To see this, fix $x \in \mathbb R$ and, aiming for a contradiction, let us suppose $f \!\restriction\! Q$ is differentiable at $x$, say with derivative $c \in \mathbb R$.

Let $\varepsilon > 0$. Because $f \!\restriction\! Q$ is differentiable at $x$, there is some $\delta > 0$ such that for all $y \in Q \setminus \{x\}$ with $|x-y| < \delta$, we have $|\frac{f(y) - f(x)}{y-x} - c| < \varepsilon$.

Because $f$ is not differentiable at $x$, and in particular does not have derivative equal to $c$ at $x$, there is some $z_0 \in \mathbb R \setminus \{x\}$ with $|x-z_0| < \delta$ such that $|\frac{f(z_0) - f(x)}{z_0-x} - c| > 2\varepsilon$.

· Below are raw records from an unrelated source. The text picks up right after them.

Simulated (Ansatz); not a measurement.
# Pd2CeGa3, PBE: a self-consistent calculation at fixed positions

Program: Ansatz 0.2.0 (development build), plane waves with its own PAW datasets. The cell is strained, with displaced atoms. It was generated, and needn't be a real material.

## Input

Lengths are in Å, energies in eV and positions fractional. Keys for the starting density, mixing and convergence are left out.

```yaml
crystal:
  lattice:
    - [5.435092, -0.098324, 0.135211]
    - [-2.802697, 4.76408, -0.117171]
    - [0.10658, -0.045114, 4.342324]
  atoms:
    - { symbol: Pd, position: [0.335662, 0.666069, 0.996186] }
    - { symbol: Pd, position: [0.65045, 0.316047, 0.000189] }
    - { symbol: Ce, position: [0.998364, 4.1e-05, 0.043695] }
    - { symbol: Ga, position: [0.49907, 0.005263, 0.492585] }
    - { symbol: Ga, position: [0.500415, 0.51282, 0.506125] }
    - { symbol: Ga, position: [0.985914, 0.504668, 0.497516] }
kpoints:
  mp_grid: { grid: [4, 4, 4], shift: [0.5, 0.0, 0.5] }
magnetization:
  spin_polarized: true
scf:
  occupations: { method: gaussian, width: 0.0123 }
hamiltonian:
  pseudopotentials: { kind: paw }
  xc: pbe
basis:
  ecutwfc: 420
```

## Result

Because $f$ is continuous on $\mathbb R$, the function $z \mapsto |\frac{f(z) - f(x)}{z-x} - c|$ is continuous on $\mathbb R \setminus \{x\}$. This means that $\lim_{z \rightarrow z_0} |\frac{f(z) - f(x)}{z-x} - c| = |\frac{f(z_0) - f(x)}{z_0-x} - c| > 2\varepsilon$. Therefore there is some $\eta < \delta-|x-z_0|$ such that if $|z_0-z| < \eta$ then $|\frac{f(z) - f(x)}{z-x} - c| > \varepsilon$.

Let $z \in Q$ with $|z-z_0| < \eta$. Then we have $|x-z| < \delta$ while $|\frac{f(z) - f(x)}{z-x} - c| > \varepsilon$. This contradicts our choice of $\delta$.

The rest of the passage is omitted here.